Chapter Two
American Pie 2
By Brett Ballard-Beach
April 12, 2012
American Pie 2 was released the first weekend in August 2001, slightly less than halfway through what turned out to be a 40-month single edit version of “’til death do us part” and precisely midway through our two years in Astoria, Queens, New York. Things were already beginning to strain by this point. Money had been tight beginning from the move out and even with both of us working (her full-time, me part-time until I completed my MA in Cinema Studies at New York University), there was never enough to be spent without always worrying that too much was being spent.
There was an increasing frequency in arguments about staying vs. moving back home vs. moving back home early vs. her moving back ahead of me to be near her family who she loved terribly and who drove her - and frequently me - up the wall. It wasn’t wall-to-wall misery, though. Not at any point. The best memory I have is of the first of our two winters 2000-2001, when the heater in the basement of our apartment building broke down and we were without hot water for two weeks through Christmas and New Year’s holidays. I remember boiling water on the stove and filling up the bathtub for her, probably about a dozen passes with a standard size teakettle. And at some point during one of those evenings, I was reading her one of Ebert’s columns, a remembrance of Cannes Festivals past, and I began laughing uncontrollably, tears streaming down my face, because I hadn’t read this dispatch yet myself and didn’t know what to expect. Laughter is contagious and pretty soon we were both howling.

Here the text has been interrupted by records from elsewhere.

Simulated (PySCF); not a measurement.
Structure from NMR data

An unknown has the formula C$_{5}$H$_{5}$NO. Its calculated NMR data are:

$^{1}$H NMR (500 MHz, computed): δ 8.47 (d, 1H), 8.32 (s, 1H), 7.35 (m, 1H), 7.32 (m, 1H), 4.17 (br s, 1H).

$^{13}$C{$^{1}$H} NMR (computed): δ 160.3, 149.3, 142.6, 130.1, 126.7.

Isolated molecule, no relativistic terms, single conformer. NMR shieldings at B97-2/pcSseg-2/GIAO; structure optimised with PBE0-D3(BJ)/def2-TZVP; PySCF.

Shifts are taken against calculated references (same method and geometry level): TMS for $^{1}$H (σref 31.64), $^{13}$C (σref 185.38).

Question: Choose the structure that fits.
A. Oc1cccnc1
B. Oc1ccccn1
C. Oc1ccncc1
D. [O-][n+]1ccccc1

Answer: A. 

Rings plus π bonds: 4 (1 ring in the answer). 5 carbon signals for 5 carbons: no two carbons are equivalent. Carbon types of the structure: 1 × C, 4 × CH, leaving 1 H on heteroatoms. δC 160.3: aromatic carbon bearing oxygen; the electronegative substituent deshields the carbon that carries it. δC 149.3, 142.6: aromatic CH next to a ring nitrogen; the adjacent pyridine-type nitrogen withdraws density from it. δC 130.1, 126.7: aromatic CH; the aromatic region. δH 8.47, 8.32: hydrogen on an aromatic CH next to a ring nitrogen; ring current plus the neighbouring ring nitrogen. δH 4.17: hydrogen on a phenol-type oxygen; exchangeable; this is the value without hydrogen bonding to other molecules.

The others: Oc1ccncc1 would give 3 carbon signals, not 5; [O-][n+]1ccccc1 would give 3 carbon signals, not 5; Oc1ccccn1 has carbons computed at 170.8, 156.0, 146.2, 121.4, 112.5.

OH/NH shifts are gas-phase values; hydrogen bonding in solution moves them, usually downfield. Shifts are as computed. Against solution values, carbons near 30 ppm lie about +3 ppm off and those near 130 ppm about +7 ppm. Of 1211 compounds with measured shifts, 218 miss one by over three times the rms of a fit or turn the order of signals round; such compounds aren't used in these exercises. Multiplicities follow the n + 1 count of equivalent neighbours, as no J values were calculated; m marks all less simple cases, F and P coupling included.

The worst memory is of a Friday where I picked her up at work and when we got home, she just let loose with her anger and frustration and sadness and feelings of helplessness over how much she hated her soul-crushing job and being on the other side of the country from her family. It was a meltdown the likes of which I had never seen from her. She just wanted to crawl in bed and stay there. So we did. The kicker is that we had plans to go out that night.
We were going to go to a silly hipster club in lower Manhattan near where Claire Danes lived at the time to watch her guest DJ. I had even picked up a ridiculously awesome outfit on the cheap at a consignment store the previous weekend. I can’t claim a deficiency of selfishness. I had built up that night in advance as a chance for us – me - to do something atypical and being denied it wounded me a lot more than I was ever willing to admit. We saw American Pie 2 at the United Artists Kaufman Astoria Stadium 14, three subway stops from our apartment, most likely with one of the last “free passes” that I had received in the mail from a former manager of mine back in Portland. I had never viewed it a second time before this week, although I recall enjoying it, overstuffed and slightly cruder than the first though it was. More on my 2012 impressions a little later.
American Wedding came out less than 12 hours after I had left my wife, telling her I wasn’t sure of my feelings for her anymore because I had become emotionally involved with a co-worker. I lied by omission, leaving out the part about how I had already slept with this woman. The timing was particularly… egregious because we had closed on a house two weeks prior. A house I would end up sleeping in only 15 nights, and making payments on for two years.